If you’re on a customer success team and tired of winging it with sticky notes and scattered emails, you’re probably thinking about playbooks. Maybe you’ve heard about Churnzero and want to actually use it for more than just tracking renewals. This guide's for you. We’ll walk through building custom playbooks that make sense for your workflow—not whatever the vendor’s webinar says. No fluff, just what you need to get started and avoid rookie mistakes.
Why bother with playbooks in the first place?
Let’s get real: playbooks are just checklists—structured, repeatable steps so your team isn’t reinventing the wheel every time a customer needs help, is up for renewal, or starts ghosting. Good playbooks mean fewer dropped balls, fewer “I thought you followed up,” and better outcomes for your customers. Churnzero’s playbook builder is pretty flexible, but it’s easy to make things too complicated, too fast.
Step 1: Figure out what you actually need a playbook for
Before you even log in, stop and ask: What’s the problem you’re solving? Playbooks aren’t magic. They just keep your team on the rails. Some typical use cases:
- Onboarding new customers (the classic)
- Handling renewals
- Managing at-risk accounts
- Upsell/cross-sell motions
- QBRs/business reviews
Don’t try to automate everything. Pick one process where you consistently see things fall apart or get inconsistent. Start there.
Pro tip: If your team ignores their current checklists, don’t expect a digital playbook to change that. Get buy-in first.
Step 2: Map out your process on paper (yes, really)
It’s tempting to jump straight into Churnzero and start clicking, but don’t. Open a doc or grab a whiteboard. Write out the actual steps you want people to take. Be honest—what steps matter? What’s just busywork?
- List the key stages (“Kickoff call,” “Send welcome email,” “30-day check-in”)
- Under each stage, jot down the specific tasks (“Schedule call,” “Send agenda,” etc.)
- Note who’s responsible for each step (CSM, onboarding specialist, etc.)
- Flag any spots where things stall or get confusing
You’ll probably realize some steps are unnecessary, or that nobody knows who owns what. Fix that now—Churnzero won’t solve unclear ownership.
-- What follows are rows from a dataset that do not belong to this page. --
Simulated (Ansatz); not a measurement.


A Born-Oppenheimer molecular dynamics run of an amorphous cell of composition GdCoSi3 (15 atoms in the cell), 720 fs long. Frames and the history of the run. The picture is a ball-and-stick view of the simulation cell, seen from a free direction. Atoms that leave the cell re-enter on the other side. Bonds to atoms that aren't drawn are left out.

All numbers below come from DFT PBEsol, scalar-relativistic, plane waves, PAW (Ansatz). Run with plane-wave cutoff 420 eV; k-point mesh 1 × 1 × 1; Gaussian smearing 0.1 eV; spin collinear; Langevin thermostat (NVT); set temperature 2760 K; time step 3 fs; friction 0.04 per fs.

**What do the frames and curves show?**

Step 3: Build your playbook skeleton in Churnzero
Log in and head to the Playbooks section. Here’s the real-world sequence:
- Create a new playbook
Give it a name your team will recognize. (“Onboarding - Standard,” not “Playbook #1.”) - Set the owner/visibility
Decide who can use it—just you, the whole team, or specific roles. - Add stages and tasks
For each stage from your process doc, add them as “Stages.” Under each stage, list out the actual tasks. - Assign owners and deadlines
You can assign tasks to roles (e.g., “CSM”) and set default due dates (like “2 days after playbook start”).
Stuff to skip:
Don’t get lost in advanced features like branching logic or complex dependencies on your first round. Keep it linear and simple.
Step 4: Make tasks that are actually useful
Be specific. “Follow up with customer” is useless. Try “Send recap email with login details,” or “Schedule 30-day review call.” Each task should be clear enough that someone new could pick up the playbook and know what to do.
You can use Churnzero’s templates for emails or meetings—just don’t overdo it. Most customers can spot a template a mile away.
What works:
- Actionable, clear task names
- Short descriptions if extra context is needed
- Linking to resources (docs, slide decks, etc.)
What doesn’t:
- Vague tasks (“Check in with customer”)
- Overloading stages with too many steps—no one wants 30 tasks for onboarding
Step 5: Add automation (but don’t go overboard)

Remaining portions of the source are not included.